If $|f|+|g|$ is constant on $D,$ prove that holomorphic functions $f,~g$ are constant on $D$.

Question

Let $D\subseteq \mathbb{C}$ be open and connected and $f,~g:D \rightarrow \mathbb{C}$ holomorphic functions such that $|f|+|g|$ is constant on $D.$ Prove that $f,~g$ are constant on $D.$

Attempt. I noticed first that this problem is already set before, and is considered to be duplicate (If $|f|+|g|$ is constant then each of $f, g$ is constant) and we are sent directly to problem sum of holomorphic functions. However, the last reference deals with the sum $|f|^2+|g|^2$, which I do not see how is connected to the sum $|f|+|g|$, as stated in our title (for example, the equality $|f|^2+|g|^2=(|f|+|g|)^2-2|f||g|$ is not helpful here).

Thanks in advance!

Answer 1

By the maximum modulus principle $|f(z)|$ has no local minimum and maximum except at its zeros. So if $f(a)=0$ then $a$ is a local minimum of $|f(z)|$ so it is a local maximum of $|g(z)|$ and $g(a) = 0$, i.e. $f(z) = g(z)= 0$.
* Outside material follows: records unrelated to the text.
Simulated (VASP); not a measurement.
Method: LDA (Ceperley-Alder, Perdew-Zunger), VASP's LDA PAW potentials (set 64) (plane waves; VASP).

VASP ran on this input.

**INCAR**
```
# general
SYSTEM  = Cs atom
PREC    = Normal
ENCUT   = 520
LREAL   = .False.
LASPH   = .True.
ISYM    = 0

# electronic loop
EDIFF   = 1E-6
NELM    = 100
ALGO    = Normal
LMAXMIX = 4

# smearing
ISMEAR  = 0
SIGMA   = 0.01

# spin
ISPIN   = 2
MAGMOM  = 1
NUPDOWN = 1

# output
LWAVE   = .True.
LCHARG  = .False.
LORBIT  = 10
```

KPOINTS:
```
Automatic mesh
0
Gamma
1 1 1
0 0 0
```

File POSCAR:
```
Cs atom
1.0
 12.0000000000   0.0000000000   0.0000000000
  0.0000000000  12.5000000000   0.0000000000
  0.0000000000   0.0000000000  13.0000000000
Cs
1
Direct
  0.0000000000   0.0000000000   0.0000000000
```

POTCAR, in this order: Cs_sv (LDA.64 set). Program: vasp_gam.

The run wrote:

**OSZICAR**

$\implies$ If $f(z)$ is non-constant then $f(z),g(z)$ have no zeros, and we can look at the holomorphic functions $F(z) = \log f(z), G(z) = \log g(z)$ and $H (z) = e^{Re(F(z))}+e^{Re(G(z))}=C$. Differentiating : $$\partial_x H(z) = Re(F'(z)) e^{Re(F(z))}+Re(G'(z))e^{Re(G(z))}=0 $$ $$ \partial_y H(z) = Im(F'(z)) e^{Re(F(z))}+Im(G'(z))e^{Re(G(z))}=0$$

so that $$0= F'(z)e^{Re(F)}+G'(z)e^{Re(G(z))}=(F'(z)-G'(z))e^{Re(F(z))}+G'(z)(e^{Re(F(z))}+e^{Re(G(z))})$$ $$ = (F'(z)-G'(z))e^{Re(F(z))}+C G'(z)$$ Finally $(G'(z)-F'(z))e^{Re(F(z))}=C G'(z)$ means that $(G'(z)-F'(z))e^{Re(F(z))}$ and $e^{Re(F(z))}$ is holomorphic, i.e. $Re(F(z))$ and $F(z),f(z)$ are constant.

Answer 2

Here is a proof that relies heavily on the open mapping theorem.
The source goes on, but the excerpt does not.